First, I apologize if this question sounds naive or does not make any sense at all since I'm not a mathematician or a math major student.
I'm working on a problem related to approximating the manifold of real-world data. As you may have known, the Manifold Hypothesis states that real-world high-dimensional data lie on low-dimensional manifolds embedded within the high-dimensional space. This hypothesis makes sense to me for continuous data like images. However, I'm not really sure about discrete data such as texts.
Let me denote $V \subset \mathbb{R}^{|V|}$ as the set of English vocabulary. Each word $w_i \in V$ is represented as a $|V|$-dimensional one-hot vector where the $i$-th entry equals 1 and other entries equal 0. I define a sentence as an ordered sequence of words $w \in V$ and is denoted as $s$. Let $S$ be the set of all possible sentences.
To be precise, my questions are:
- Is $V$ discrete? Is it a closed set?
- Is $S$ discrete? Is it a closed set?
- If $S$ is discrete, is it possible that a manifold can lie inside it?
I'm pretty sure that my questions are somewhat sounded very dumb, so I'm very grateful for your help and patience.
This is from a mathematician's perspective, so I apologize if there are some technical details that are irrelevant to the question you are asking :).
If I understand correctly: $V$ is just the set $$\{(1,0,0,\dots, 0), (0,1,0,\dots, 0),\dots, (0,0,\dots, 0, 1)\}\subset\mathbb R^n,$$ where $n\in\mathbb N$ is the number of words in your vocabulary. Then $V$ is a basis of $\mathbb R^n$, it is discrete (since it is finite), and it is closed (in the canonical topology). $S$ is now defined as what you may write as $$\bigcup_{m\in\mathbb N_0} V^m,$$ i.e. it is the set of all finite sequences of words. Now it becomes a bit more tricky to say whether $S$ is discrete or closed, since these are topological properties, so they depend on what topological space you embed $S$ into.
I suggest that we embed $S$ into the product space $$(\mathbb R^n)^{\mathbb N},$$ associating to a $(w_1,w_2,\dots, w_m)\in V^m\subset S$ the sequence $$(w_1,w_2,\dots, w_m, 0, 0, \dots)\in (\mathbb R^n)^{\mathbb N}.$$ As is usual, the space $$(\mathbb R^n)^{\mathbb N}$$ shall be equipped with the product topology (see H. Schubert, Topologie (1969), pages 30ff. or https://encyclopediaofmath.org/wiki/Topological_product or https://en.wikipedia.org/wiki/Product_topology).

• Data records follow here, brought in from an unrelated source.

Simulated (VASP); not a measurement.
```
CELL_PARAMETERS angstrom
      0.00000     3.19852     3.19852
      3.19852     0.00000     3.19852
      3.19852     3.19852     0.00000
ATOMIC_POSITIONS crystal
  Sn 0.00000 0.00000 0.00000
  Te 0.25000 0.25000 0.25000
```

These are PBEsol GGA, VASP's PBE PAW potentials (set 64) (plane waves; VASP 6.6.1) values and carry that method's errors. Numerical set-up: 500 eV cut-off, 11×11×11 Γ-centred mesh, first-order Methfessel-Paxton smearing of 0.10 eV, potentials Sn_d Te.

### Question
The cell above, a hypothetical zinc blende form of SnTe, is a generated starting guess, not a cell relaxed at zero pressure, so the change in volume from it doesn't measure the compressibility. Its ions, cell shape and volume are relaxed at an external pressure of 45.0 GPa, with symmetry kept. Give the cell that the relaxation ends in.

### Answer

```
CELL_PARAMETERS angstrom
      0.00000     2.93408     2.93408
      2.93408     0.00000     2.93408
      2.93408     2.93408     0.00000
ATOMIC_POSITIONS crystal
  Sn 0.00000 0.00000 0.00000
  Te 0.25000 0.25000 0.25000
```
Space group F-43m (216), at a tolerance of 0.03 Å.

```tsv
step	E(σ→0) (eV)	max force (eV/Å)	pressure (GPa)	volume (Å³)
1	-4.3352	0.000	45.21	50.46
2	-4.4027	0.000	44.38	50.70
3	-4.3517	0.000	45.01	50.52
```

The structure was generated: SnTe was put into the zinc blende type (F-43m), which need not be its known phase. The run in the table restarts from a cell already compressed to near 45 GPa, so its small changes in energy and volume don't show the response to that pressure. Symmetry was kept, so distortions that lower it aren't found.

Claim. With the above conventions, $S$ is discrete but not closed.
Proof. Take any (in the sense of the embedding above) $$(w_1,w_2,\dots, w_m, 0, 0, \dots)\in S.$$ Then, since $V$ is discrete, for each $w_i$, there exists a neighborhood $U_i\subset\mathbb R^n$ of $w_i$ such that $V\cap U_i = \{w_i\}$. Then $$S\cap U_1\times U_2\times\dots\times U_m \times\mathbb R^n\times\mathbb R^n\times\dots=\{(w_1,w_2,\dots, w_m, 0, 0, \dots)\}.$$ This shows that $S$ is discrete. We now come to non-closedness of $S$: Consider the sequence $(x_k)_{k\in\mathbb N}$ with each $x_k\in S$ given by $$x_k=(\underbrace{w, w,\dots, w}_{k\text{ times}}, 0, 0, 0,\dots),$$ where $w\in V$ is any word. Then (exercise) the $x_k$ converge to $$(w,w,w,w,w\dots)\in (\mathbb R^n)^{\mathbb N}.$$ However, this is not a sentence since there are infinitely many words. Therefore $S$ is not closed. $\square$
Now about manifolds: The theory of infinite-dimensional manifolds is very complex and I know little about it, so I will restrict myself to looking at the following set: $$S_k=\{\text{All sentences with at most $k$ words}\}$$ for some $k\in\mathbb N$. A sentence is always an element of the form $$(w_1,w_2,\dots, w_l, 0, 0,\dots, 0)\in(\mathbb R^n)^k$$ for some words $w_1,\dots, w_l\in V$ and $l\in\{0,1,\dots, k\}$. Now $S_k$ is a subset of $(\mathbb R^n)^k$, which is much easier to handle.
Note. In fact, one can think of $S_k$ as a set of matrices, let me know if you are interested in me elaborating on this.
In this new setting, with the canonical topology of $(\mathbb R^n)^k$, one actually has that $S_k$ is discrete and closed. In particular, $S_k$ can itself be seen as a $0$-dimensional submanifold of $\mathbb R^{n\cdot k}$. However, it can have no higher dimension that $0$. The way that I understand the manifold hypothesis though would be that the sentences contained in $S_k$ which appear in the real world lie on some "nice" submanifold of $\mathbb R^{n\cdot k}$, even though I would first need to read more about the latter hypothesis.